[Info-vax] Current VMS engineering quality, was: Re: What's VMS up to these

Tue Mar 13 19:02:05 EDT 2012

Michael Kraemer wrote:

> Crashing an entire workstation cluster due to some network problem
> can hardly be called "the right thing".

Actually, it unfortunatly is.  If a network problem results in possible
cluster partitioning, or nodes that got locked due to loss of quorum but
whose view of the cluster became stale ( no update to locks, logical
names and all thsoe shared structures), then the best way is to simply
force that node to reboot to ensure its stale data is not used.

Say you had application X running on the local node. It had a lock on a
remote node as well as on the local node.

When the link is broken, node X freezes due to loss of quorum. Rest of
cluster will eventually kick that node out after the recnxinterval
timeout. When this happens, the surviving cluster will zap all locks
that X had.

Now, node X still thinks that it has a lock on both the local and remote
files. The rest of the cluster sees X has having no locks.

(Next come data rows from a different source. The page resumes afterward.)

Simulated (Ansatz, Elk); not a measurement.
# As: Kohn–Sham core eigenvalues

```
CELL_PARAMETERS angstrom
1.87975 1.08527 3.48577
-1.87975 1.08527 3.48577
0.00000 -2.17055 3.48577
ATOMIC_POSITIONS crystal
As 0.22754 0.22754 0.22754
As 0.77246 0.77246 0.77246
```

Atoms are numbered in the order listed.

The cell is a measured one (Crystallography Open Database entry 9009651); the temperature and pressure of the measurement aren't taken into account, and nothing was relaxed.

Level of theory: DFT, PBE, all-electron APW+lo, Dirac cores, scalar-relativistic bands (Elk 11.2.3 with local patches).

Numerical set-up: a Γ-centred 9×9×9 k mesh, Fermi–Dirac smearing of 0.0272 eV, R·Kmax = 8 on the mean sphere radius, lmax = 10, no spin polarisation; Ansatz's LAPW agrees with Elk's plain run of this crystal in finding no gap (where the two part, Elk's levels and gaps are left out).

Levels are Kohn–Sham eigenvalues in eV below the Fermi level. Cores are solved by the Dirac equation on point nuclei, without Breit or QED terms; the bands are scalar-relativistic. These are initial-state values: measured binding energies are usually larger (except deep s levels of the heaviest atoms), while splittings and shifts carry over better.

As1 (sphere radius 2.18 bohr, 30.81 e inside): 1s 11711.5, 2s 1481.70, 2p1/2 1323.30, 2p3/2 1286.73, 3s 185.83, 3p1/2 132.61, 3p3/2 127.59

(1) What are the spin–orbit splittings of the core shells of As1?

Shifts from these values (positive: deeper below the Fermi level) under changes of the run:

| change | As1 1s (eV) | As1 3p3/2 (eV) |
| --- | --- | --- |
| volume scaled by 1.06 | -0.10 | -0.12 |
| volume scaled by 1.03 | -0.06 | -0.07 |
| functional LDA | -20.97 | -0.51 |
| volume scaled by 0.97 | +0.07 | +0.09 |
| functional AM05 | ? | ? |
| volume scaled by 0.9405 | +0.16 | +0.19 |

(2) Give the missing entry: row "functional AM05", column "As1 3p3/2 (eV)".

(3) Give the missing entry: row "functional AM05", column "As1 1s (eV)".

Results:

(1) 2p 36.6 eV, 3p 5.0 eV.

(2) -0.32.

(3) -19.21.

If you allowed X to rejoin the cluster, you can't merge the 2 lock
tables because meanwhile, application on node Y might have taken a lock
and started to use that remote file (since that file became lockable
once node X was declared lost).

This is where the real VMS engineering did shine. They made unpopular
decisions (such as forcing a crash, or the much hated RWAST and RWMBX
states) because they did spend the time to think about all the
implications and saw possibilities where there would be corruption and
made damned sure that it wouldn't happen.